How to use an intervalometer

29 November 2019

The cheapest way of taking a photo through a telescope is using a mobile phone, normally stabilised using a phone adapter, such as the saxon ScopePix.

This is a good start, but the next step in astrophotography is to use a DSLR. These attach to the business end of your scope using an adapter called a t-ring (this is a photo of mine).

But then you've got a whole new set of problems. Every time you press the shutter button, you rock the scope slightly and it ruins the photo. And you want to take lots of photos so you can give them to your stacking software. And you don't want to be hovering over your rig all night, just pressing the button every minute or so. After all, we all need to sleep occasionally.

What you need is a way of pressing the button without your having to actually be there. If only there were some gadget that does that for you.

Of course there is, it's called an intervalometer, and it’s like an old cable release with a brain. Most DSLR astrophotographers use them all the time.

The intervalometer connects to your DSLR using a cable (some newer ones do it wirelessly). Put simply, it just presses and releases the shutter release on your DSLR, but it’s programmable. With it running on your camera in bulb mode, you can do a pile of things.

You can set the time between when it presses the button and when it releases it – giving the length of your exposures. You can set the time between when it presses the button and when it presses the button again. You can set the number times it repeats all this. You can set a delay so it doesn’t do anything for some time after you’ve started it running.
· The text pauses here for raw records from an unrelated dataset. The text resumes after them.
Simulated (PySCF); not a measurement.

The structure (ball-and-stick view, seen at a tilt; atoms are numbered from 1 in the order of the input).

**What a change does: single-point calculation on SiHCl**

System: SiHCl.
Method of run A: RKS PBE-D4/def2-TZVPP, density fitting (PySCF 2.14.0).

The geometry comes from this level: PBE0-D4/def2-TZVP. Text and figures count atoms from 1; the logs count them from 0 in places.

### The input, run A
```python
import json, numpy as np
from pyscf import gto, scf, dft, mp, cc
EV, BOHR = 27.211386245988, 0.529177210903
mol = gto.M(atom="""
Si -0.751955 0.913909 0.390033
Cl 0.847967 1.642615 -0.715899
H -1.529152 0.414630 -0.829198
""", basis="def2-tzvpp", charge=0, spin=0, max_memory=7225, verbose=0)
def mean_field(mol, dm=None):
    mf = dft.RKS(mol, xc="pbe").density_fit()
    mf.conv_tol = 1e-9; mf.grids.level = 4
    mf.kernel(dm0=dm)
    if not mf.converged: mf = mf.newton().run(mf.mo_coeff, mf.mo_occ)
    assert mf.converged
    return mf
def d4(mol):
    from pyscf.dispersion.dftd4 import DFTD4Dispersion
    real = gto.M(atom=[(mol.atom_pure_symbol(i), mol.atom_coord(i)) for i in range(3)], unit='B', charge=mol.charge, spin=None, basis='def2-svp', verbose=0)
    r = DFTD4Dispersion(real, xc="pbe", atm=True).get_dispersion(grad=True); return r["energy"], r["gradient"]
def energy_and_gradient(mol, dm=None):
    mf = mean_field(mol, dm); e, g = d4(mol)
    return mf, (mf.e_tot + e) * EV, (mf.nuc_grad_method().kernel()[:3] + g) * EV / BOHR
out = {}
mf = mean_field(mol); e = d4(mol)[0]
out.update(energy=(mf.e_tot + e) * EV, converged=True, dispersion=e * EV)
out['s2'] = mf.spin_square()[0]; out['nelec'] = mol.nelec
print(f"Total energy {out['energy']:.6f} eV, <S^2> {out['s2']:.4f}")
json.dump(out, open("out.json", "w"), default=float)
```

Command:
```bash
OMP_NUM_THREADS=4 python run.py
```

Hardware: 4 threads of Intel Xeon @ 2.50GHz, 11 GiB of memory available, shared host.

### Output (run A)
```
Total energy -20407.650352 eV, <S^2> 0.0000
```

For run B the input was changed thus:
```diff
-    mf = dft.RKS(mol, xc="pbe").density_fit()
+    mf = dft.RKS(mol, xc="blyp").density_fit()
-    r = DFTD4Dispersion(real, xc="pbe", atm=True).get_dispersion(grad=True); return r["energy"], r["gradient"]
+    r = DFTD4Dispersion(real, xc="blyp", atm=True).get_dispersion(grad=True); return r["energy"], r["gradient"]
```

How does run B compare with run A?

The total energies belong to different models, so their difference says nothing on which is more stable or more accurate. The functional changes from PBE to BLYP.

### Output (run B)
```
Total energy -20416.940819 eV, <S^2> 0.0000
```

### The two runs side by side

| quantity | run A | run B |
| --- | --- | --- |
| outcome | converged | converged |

Last night I needed to take a time lapse of Orion rising. I’d set up my DSLR on a tracker, pointed it at where Orion was (behind a fence and some trees) and set the tracker in motion. I set the intervalometer to take a series of 75 exposures, each one being 30 seconds, and separated by two minutes. Then I set an alarm and went to bed.

Automation works!

One caveat though, try to remember to keep it out of the frost!